The British teenager accused of lying about a rape arrives at Famagusta District Court in Paralimni for sentencing: EPA
The British teenager accused of lying about a rape arrives at Famagusta District Court in Paralimni for sentencing: EPA

As a young holidaymaker’s life lies in ruins after she was raped in Cyprus, according to her statements, by a gang of young Israeli males, the question that no one has answered is why the Cypriot authorities were so relaxed about allowing the alleged rapists to leave the country.

Under normal circumstances in today’s Europe – and Cyprus is an EU member state – accusations of rape, even in the context of drink-fuelled, testosterone-charged sexual encounters in package holiday resorts, must and are expected to be taken very seriously indeed. Now a Cypriot court has to decide whether to exonerate the British girl, in place of the conveniently suspended sentence which judges use to let someone off a prison sentence but still leave the stain of guilt.

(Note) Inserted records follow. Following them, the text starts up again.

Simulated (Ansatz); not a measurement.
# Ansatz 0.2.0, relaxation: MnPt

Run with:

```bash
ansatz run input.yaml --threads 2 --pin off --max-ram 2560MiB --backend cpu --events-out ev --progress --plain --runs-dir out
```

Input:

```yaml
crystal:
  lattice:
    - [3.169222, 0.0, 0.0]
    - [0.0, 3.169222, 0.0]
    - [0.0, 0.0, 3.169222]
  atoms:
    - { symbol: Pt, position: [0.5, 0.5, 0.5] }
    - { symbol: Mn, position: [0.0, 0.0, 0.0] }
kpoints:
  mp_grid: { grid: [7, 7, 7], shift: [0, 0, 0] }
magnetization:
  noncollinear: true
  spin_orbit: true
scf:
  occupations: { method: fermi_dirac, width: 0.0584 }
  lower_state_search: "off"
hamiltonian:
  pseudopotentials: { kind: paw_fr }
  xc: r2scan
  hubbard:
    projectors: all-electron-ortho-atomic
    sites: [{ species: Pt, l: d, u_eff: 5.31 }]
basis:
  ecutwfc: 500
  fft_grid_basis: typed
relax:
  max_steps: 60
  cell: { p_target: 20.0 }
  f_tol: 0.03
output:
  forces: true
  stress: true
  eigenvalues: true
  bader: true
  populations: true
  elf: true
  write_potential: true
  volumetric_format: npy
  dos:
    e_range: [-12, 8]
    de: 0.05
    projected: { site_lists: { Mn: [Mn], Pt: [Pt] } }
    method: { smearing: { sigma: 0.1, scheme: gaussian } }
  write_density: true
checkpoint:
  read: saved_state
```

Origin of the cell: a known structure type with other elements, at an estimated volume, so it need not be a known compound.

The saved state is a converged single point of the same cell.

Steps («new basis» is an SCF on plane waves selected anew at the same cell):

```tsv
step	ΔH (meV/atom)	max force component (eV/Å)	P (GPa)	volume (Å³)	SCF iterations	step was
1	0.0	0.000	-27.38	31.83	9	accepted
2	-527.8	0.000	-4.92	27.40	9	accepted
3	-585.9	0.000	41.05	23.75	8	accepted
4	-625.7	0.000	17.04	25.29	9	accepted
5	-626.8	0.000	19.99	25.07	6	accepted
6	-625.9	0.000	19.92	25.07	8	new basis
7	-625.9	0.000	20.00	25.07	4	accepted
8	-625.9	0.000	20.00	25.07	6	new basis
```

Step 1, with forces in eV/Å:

What has not been mentioned, however, is that this case fell foul of one of the most important geopolitical stand-offs in the east Mediterranean, involving power politics well above the pay grade of any middle-rank Cypriot judge – let alone a teenage victim of alleged male sexual brutality. At the time the British tabloids were working themselves into a lather over the Cypriot judicial system, the government of Cyprus was entering into a major new alliance with Israel and Greece which will alter the balance of power in the eastern Mediterranean.

On 3 January, Israel moved into the ranks of a potential energy superpower, when prime minister Benjamin Netanyahu signed an agreement in Athens with the prime ministers of Greece and Cyprus to build an undersea natural gas pipeline from Israel to Europe. A 1,900-kilometer offshore and onshore pipeline will take gas from Israeli territorial waters to the western Greek mainland via Cyprus and Crete and then on towards Europe. This is the biggest joint Israeli-EU economic project as part of the EU’s desperate search for energy sources to replace coal, nuclear and oil.

The deal lessens the power of Gulf oil producers as well as Iran. When fully developed, the Israeli gas fields guarantee Israel’s energy needs for the next 60 years. Like Britain’s North Sea oil and gas, which provided the income to allow Margaret Thatcher to cut taxes and de-industrialise Britain in the 1980s, this is a major economic windfall for Israel.

For Greece and the Greek Cypriot government it is a major strategic move in its unending quarrel with Turkey, whose soldiers still occupy the northern third of Cyrpus and whose warplanes regularly overfly Greek islands and Greece’s territorial waters in the Aegean. Some Greek holiday islands lie nearly as close to Turkey as the Isle of Wight to Hampshire, and the Turkish strongman leader Recep Tayyip Erdogan increasingly likes to profile himself as a man willing to use military force to advance Turkey’s ambitions.

There are Greek fears that an agreement signed between Erdogan and the officially recognised, if contested, government of Libya in Tripoli in November is aimed at asserting Turkish control over Greek waters. Tripoli and Ankara drew up a map dividing the waters of the Eastern Mediterranean between Turkey and Libya; it cuts right across the seas claimed by both Athens and Nicosia, and where both Cyprus and Greece hoped they may find gas to sell.

So the triple alliance between Greece, Israel and Cyprus, with the blessing of the EU and the tacit approval of the US, is a warning shot to Erdogan that Greece and Cyprus are not alone if he were to indulge in any military adventurism offshore from Turkey. It was surely in this context that the young Israeli men were sent home as fast as possible, so as not to make their detention in Cyprus while the rape allegations were properly investigated into a public issue between Nicosia and Jerusalem.

Israel never surrenders its citizens and Israeli public opinion is passionate to the point of fanaticism in defending Israelis under any sort of attack abroad. Once home, the young men were safe from Cypriot or any legal investigation.

Of course, every judge is independent – but raison d’état still exists, and words can be had in many different ways in many different corridors so that keeping the Israelis under lock and key in Cyprus was averted and the anti-Turkish alliance was consolidated.

Denis MacShane is the UK’s former minister of Europe who dealt with Greece, Cyprus and Turkey when at the Foreign Office.